Take the subject of ghosts, for instance. I've never seen one
myself, but other people say they have. So I can't believe in
ghosts, but I can't disbelieve either. I guess it depends on who
is telling you the story and what you think they might be
getting out of it.
My friend Jude, who lives in Glastonbury, quite often has
ghostly experiences. She told me that one day, walking along
Chilkwell Street, she was greeted by an old lady on a doorstep.
"Hello," the old lady said, brightly.
"Hello," said Jude, and then walked on, not thinking any more
about it. It was only later that she heard that the old lady had
died the day before she met her.
It's the sheer mundaneness of the encounter that makes this
particular story at least plausible. There's no histrionics
here, no ghoulish ghastliness, just a little old lady hanging
around in the world a little longer than is normally expected of
dead people, saying hello to any passing person with the
extra-sensory equipment to notice her.
You may wonder why she was hanging around. Who knows? Maybe it
was a nice day, and she didn't feel up to the journey just yet.
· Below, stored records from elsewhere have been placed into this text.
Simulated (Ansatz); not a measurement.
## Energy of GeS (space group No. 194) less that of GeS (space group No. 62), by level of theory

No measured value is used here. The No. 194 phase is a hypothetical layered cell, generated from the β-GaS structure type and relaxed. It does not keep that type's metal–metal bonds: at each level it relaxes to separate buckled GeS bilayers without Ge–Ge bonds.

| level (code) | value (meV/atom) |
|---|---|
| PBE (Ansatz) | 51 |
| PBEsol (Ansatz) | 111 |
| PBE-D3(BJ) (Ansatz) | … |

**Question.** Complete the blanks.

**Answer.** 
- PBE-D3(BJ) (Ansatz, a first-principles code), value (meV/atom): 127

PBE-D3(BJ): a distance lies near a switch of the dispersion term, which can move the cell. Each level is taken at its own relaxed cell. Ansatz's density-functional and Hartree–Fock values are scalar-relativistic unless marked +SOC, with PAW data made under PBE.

Maybe she liked saying hello to people. (She was probably a nice
person in life, why not in death too?) Maybe Charon was on
strike, and the heavenly ferry hadn't arrived. Maybe she was
just whiling away the time of day, being far too interested in
the local comings and goings to let a little thing like death
distract her.
Anyway, she did her small bit of polite domestic haunting for a
day or two, and was on her way, never to be seen again.
Another friend of mine, Steve, stayed in a haunted house once.
This was in Gabalfa in Cardiff, a few years back. The story of
the haunted house had been in the local papers, which were
offering a challenge for people to stay in it overnight. So
Steve and a friend took up the challenge, got the keys, and
spent the night there.
There was some dispute over who, exactly, this ghost was
supposed to be. Some said a headless soldier, others the spirit
of Elvis Presley (although quite why Elvis Presley would want to
visit Gabalfa in Cardiff escapes me: perhaps he'd been
recommended it by the spirit of Richard Burton, who might, at
least, have heard of the place). Anyway, whoever it was, Steve
and his friend nabbed a couple of bottles of wine, and let
themselves in.
It was a quite ordinary house, still furnished. Nothing unusual
at all. Except that, at certain times, the room would go deadly
cold, and there would be this strange smell, like lavender. This
is known in the profession as a cold spot, and is quite common,
apparently.
Steve is the sensitive type. He knows about these things. Me,
I'm far too worldly for that. I probably wouldn't even have
noticed the cold spot, being far more likely to be interested in
the wine.
Well I'm sorry. My ghost stories seem to lack punch. Steve went
to bed, and had a really nice night's sleep. And that's all
there is. He says he had a better night's sleep than he normally
does.
There was a bit of a kafuffle the following day, however. Steve
went out to the nearby shop to get some stuff in for breakfast,
and was instantly surrounded by the local kids, wittering on
enthusiastically about the house and its haunted status. Later
the previous tenants turned up (these were the ones who had
declared the house to be haunted) and then the tenants before
them. It was this last family who had been the source of all the
rumours. The grandmother was reputed as a medium, and used to
dabble in the occult
occasionally. It was she who would channel the spirit of Elvis
and who claimed to see the headless soldier.
So maybe now we know what this was all about. A dispute between
tenants. The previous tenants and the ones before them hated
each other, and there was a good deal of taunting between the
two families, the former calling the latter "evil".
Later again the press turned up, and Steve invited the reporter
in, but he refused. He stood on the doorstep and asked Steve
some questions. Had Steve noticed anything?
"A little bit of astral disturbance," said Steve, and he saw the
reporter write it down - "astral disturbance" - very carefully,
in his notebook. And what was it like to sleep there?
"Very nice," said Steve. "I had my best sleep ever."